JC, I am not trying to defend the insurance company folks; they will always find a great way to make the most money possible. The reason they won't give you discounts for the commercial stuff, is because it doesn't reduce the likelihood of you putting your sailboat onto a lee shore. In other words, those tickets make you a much more competent mariner, but not in terms that meaningfully mitigate their risks of having to pay out a claim against your new sailboat. I have trained lifelong freighter captains and they were surprised how much new information they picked up in a few days, because the content is specifically relevant to cruising boats and the scenarios we find ourselves in, which are very different from the risks on large, powered commercial craft. In terms of personal risk, I've seen experienced sailors doing things around winches that could one day cost them some fingers, or worse yet, a thumb. On my boat, in 20 kts of wind, there's something like 4000 lbs of line force on my Genoa sheets. When the sail is flogging, the peak line force can be much more than that. The cost of a moment's inattention can be very different than in a dinghy. Just sayin'...
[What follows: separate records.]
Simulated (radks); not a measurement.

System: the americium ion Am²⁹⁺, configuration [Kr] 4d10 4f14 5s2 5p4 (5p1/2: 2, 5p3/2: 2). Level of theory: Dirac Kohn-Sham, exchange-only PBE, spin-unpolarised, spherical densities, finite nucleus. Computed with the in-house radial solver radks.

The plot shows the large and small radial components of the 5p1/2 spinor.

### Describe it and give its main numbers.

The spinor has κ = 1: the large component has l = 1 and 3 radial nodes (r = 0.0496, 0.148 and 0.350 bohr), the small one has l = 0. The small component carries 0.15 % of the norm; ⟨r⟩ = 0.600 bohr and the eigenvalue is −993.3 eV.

Originally Posted by jcwhite View Post
Thanks folks!

I am indeed in the PNW - I'll be mooring in Victoria (and yes, when I was last around the West side of the island it was aboard the Pacific Grace). I can't pretend I know the waters around Victoria like the back of my hand, but I do know how the currents form and where the rocks are likely to be (oceanographer ) so I'd be staying away from the rips and channels. I've been out on sailboats a fair bit - what will be new is the skippering, not the sailing.

That being said, I read through the syllabus Jack linked, and I was reasonably impressed. The chartwork, rules of the road and weather stuff I could quiz on now (I did so as I read it), but there's a lot in other sections that I didn't know (some of the power-oriented skills, rescuing a MOB under sail). I'll certainly put both of those courses fairly high up on my list. I'll also be fishing around for recommended instructors . . .

While I can't say that I'll take the course before I ever leave the dock, I will certainly take it, and reasonably soon. One thing re: insurance. I was talking to a Dolphin broker, and they were going to give me $15/yr off my insurance with a CYA course (not much, but a little). I was amazed, however, that she wasn't willing to give me anything for commercial/TC tickets (like an SVOP, MED A3, MED A1/2, etc), or for my previous offshore sea time (which is signed off by the skipper). Is that common?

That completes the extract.